Big Island residents still reeling from the aftermath of Iselle can take heart. More relief supplies are on the way through the American Red Cross.
Many were upset Tuesday morning when they went to the Hawaii Red Cross shelter in Pahoa, only to find out volunteers had run out of most supplies, like batteries, water and tarps.
Volunteers say supplies were limited and thus difficult to get.
“We bought just about everything we could find on the island so we’re shipping other items over,” said Denise Everhart, Hawaii Red Cross. “Home Depot has helped us, Walmart is helping us, a few other companies are helping us by donating items and we’ve had some air freight donated, so we’re flying some supplies over.”
The Red Cross says a barge with supplies could have arrived earlier, but was diverted to rescue the crew of the sailboat that was caught in Hurricane Julio.
Supplies will continue to be distributed Wednesday at the following times and locations:
- Pahoa Community Center parking lot – 15-2910 Puna Road, Pahoa (10 a.m.-6 p.m.)
- Puna Covenant Church – 16-647 Old Volcano Road, Keaau (10 a.m.-1 p.m.)
The Hawaii Red Cross also has a shelter open at the Pahoa Community Center to support the individuals and families impacted by the storm. Residents needing to stay in the shelter will be provided with meals and a cot to sleep on and will also be able to take a shower and charge their phones at any time of the day.
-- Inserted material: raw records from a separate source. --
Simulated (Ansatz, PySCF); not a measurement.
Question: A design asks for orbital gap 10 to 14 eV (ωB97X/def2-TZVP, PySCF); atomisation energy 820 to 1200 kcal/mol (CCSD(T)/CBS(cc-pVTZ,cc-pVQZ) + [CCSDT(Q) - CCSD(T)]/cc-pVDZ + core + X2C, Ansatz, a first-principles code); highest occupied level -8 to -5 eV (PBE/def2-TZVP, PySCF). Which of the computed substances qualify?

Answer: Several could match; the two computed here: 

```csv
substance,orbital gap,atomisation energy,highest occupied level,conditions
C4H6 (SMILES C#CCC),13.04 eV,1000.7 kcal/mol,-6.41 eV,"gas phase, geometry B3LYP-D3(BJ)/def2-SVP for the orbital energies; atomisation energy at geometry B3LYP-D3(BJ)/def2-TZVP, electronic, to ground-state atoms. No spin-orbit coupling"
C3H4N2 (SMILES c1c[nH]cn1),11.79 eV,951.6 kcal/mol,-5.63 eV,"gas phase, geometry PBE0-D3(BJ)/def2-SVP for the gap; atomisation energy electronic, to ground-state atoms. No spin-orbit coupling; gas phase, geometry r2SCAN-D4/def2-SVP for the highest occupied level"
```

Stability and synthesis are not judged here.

Due to Hawaii’s isolation and vulnerability, the Red Cross recommends that people prepare their emergency kits for seven days and bring their emergency supplies with them to shelters.
Big Island damage assessment teams and caseworkers are continuing to visit the hardest-hit areas to determine what resources and assistance can be provided.
The organization is accepting donations to help with relief and recovery efforts. Click here for more information.
“The best way to donate is actually to donate money to the Red Cross because that way we can turn around and buy the supplies and get them out there in an orderly fashion,” Everhart said.